July 27th, 2016, 02:31 PM  #1 
Newbie Joined: Jul 2016 From: New York City Posts: 4 Thanks: 0  I love math, however I am not sure what direction to take
I am now taking an algebra ii course as a college sophomore and I have realized that I have a real passion for math. Math is something used in science, engineering, building, finance, etc and it goes back thousands of years. It seems to be much more elegant, logical and universal than computer science which until now I had planned on pursuing. I dream of tutoring high school and college students and someday teaching in college. So many students drop of school because of math, I feel that a teacher who who understands the beauty of math may make a difference in many young lives. The professor I have now, a wonderful woman from China, has really turned me on to it. I'm now at City College in New York City which has a good math department. I wonder if I should plan on going to Colombia U, right next store, for a masters and doctorate. I wonder if that is realistic. I also wonder how realistic a career in math is altogether. Some people ask me "What are you really going to do with a math degree?" So is this a realistic plan? Thank you. Last edited by sarahwarschun; July 27th, 2016 at 02:34 PM. 
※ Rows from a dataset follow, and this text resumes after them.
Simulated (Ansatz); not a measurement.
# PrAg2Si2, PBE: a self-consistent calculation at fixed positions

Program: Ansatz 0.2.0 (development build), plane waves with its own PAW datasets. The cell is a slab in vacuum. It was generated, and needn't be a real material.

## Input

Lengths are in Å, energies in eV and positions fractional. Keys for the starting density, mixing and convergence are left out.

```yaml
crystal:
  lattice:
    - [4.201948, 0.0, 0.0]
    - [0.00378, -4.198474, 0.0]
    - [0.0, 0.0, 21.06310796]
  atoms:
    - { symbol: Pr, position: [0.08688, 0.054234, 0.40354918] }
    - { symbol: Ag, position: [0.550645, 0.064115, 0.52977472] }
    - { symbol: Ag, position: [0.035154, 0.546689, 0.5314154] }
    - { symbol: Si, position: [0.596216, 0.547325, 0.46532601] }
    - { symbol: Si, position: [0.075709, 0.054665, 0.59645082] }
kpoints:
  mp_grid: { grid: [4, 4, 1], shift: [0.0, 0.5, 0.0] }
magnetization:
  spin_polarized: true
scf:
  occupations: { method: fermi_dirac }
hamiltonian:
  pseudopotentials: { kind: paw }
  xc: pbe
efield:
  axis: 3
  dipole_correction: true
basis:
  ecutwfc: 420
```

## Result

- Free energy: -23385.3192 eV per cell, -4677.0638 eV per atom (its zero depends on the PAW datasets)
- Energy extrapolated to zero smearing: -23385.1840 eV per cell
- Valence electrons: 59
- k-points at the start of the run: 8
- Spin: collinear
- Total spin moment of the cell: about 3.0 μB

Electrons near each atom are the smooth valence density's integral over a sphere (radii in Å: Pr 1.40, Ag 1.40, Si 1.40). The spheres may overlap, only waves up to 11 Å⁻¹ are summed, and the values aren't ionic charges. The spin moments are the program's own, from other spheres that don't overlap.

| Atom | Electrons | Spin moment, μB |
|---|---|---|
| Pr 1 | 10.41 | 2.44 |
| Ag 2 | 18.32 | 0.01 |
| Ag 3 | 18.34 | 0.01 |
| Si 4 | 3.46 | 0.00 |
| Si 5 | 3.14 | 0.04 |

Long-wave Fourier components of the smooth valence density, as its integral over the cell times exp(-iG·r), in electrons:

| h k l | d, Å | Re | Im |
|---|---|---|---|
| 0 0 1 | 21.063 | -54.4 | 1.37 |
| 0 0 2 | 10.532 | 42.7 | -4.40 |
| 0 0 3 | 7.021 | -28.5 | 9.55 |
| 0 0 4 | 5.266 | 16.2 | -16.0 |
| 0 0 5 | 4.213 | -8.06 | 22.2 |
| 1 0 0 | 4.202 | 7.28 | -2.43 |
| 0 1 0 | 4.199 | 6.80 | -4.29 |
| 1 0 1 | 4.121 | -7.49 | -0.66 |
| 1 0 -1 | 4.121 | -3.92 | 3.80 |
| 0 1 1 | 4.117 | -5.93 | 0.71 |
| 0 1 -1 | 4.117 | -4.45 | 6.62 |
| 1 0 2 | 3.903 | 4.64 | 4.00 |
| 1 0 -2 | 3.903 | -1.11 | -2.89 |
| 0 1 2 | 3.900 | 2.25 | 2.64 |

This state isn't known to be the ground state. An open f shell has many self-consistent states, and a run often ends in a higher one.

July 27th, 2016, 06:02 PM  #2 
Senior Member Joined: Feb 2016 From: Australia Posts: 1,847 Thanks: 661 Math Focus: Yet to find out. 
When people ask me "What are you going to do with a math degree?", i tell them, "I don't care, i just like math". But yes, it's a realistic plan. Do what you want, what you enjoy, and success will chase you down, regardless of whether or not you desire it. And welcome to the forum! 
July 27th, 2016, 07:03 PM  #3  
Senior Member Joined: Dec 2012 From: Hong Kong Posts: 853 Thanks: 311 Math Focus: Stochastic processes, statistical inference, data mining, computational linguistics  Quote:
Have you taken other advanced maths courses before? How do you find stuff like analysis and linear algebra? Quote:
(I would suggest, however, that you continue to major in CS and do a second major in mathematics, or the other way around. Flexibility in career choice is very important and much of CS can be applied in mathematics and vice versa anyway. If you look up the curricula of the 'numerical analysis' course in mathematics and 'scientific computing' course in CS, you'll find that they're almost the same ) Quote:
Quote:
 
July 27th, 2016, 07:43 PM  #4 
Math Team Joined: Dec 2013 From: Colombia Posts: 7,697 Thanks: 2681 Math Focus: Mainly analysis and algebra 
The study of academic subjects is seen in Europe and, I believe, the US as a sign that you can learn to a high level and thus opens doors t (almost) any career that you fancy. Having said that, if you wish to teach, especially in schools, investigate the requirements. Usually in Europe and the US a teaching qualification is required. This doesn't in any way prohibit you studying a masters or PHD but such courses may delay your entry into teaching because you'll need to do the teaching qualification afterwards. 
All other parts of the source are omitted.